CMOS vs CCD Camera Sensors


A few days ago I watched a video of a photographer talking about CMOS versus CCD sensors*. Nearly all digital cameras nowadays have CMOS sensors, and the advantage of them apart from any other consideration is the speed with which the signal can be taken off the sensor and stored on the card.

The faster the signal can be taken off the sensor, the faster the camera can take photos one after another. It is not uncommon now for cameras to be able to take anywhere from ten to twenty frames a second.

And a photographer might want to take many photos in rapid succession for rapidly-changing events such as gymnastics, or wildlife in motion.

CMOS sensors can transfer information of the card in one batch. In comparison, CCD sensors are read line by line, so cameras cannot read photos from the sensor to the card at the same rate. If the information is still on the sensor, the photographer cannot take the next shot until the data has been transferred.

So why the interest in CCD sensors?

Well, the photographer in the video thought the photos from CCD sensors had a certain quality, a more film-like quality than photos from CMOS sensors.

I decided I wanted to find out for myself. I have Nikon lenses, so it made sense to buy a used Nikon camera with a CCD sensor.

In fact I used to have a Nikon D70, which has a CCD sensor. It was the second digital camera I owned.

So I turned to eBay. The camera was very cheap. After all it only has six mega-pixels. Smartphones have twice as many pixels (albeit smaller ones).

Here is a list of Nikon cameras with CCD sensors

D100
D200
D40
D40x
D50
D60
D70
D80
D3000

The photo at the top of this article is a sample shot from the D70. For the technical info – I shot at 1/125th of a second at f5.6 and ISO 200 with a 35mm f1.8 lens.
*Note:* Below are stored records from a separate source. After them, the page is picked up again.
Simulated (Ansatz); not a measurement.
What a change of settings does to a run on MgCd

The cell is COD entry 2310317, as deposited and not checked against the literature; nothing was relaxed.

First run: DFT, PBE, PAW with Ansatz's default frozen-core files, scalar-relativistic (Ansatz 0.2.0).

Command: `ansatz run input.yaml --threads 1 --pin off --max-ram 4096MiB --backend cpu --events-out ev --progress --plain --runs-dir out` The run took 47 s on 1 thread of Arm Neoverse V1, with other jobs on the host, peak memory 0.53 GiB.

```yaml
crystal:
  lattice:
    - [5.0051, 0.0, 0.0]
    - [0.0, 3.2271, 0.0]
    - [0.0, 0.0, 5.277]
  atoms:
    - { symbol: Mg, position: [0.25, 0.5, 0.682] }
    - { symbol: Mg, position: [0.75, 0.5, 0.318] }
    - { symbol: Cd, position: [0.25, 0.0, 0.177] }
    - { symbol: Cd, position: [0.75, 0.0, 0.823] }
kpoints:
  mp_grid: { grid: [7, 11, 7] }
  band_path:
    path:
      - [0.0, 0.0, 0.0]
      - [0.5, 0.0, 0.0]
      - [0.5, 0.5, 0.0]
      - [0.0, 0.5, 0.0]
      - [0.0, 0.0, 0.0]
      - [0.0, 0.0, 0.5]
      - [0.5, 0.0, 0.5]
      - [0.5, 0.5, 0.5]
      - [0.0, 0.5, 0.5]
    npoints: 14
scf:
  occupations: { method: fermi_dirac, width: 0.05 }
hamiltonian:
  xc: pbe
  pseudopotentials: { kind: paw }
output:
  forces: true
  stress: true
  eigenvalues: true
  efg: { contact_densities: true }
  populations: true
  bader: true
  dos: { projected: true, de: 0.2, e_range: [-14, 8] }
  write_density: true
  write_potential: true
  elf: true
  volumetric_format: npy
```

What do you think? Is the photo quality pleasing?

Tech Info

CMOS stands for ‘complementary metal-oxide semiconductor.’ A CMOS sensor converts the charge from a photosensitive pixel to a voltage at the pixel site. The signal is then converted by row and column to multiple on-chip, digital-to-analog converters that can transfer voltage read-outs at high speed, with low sensitivity, and high, fixed-pattern noise.

CCD stands for ‘charged coupled device’. A CCD sensor is a silicon chip that contains an array of photosensitive sites It is an analog device and its output is immediately converted to a digital signal by an analog-to-digital converter. The voltage is then read from each site to reconstruct an image.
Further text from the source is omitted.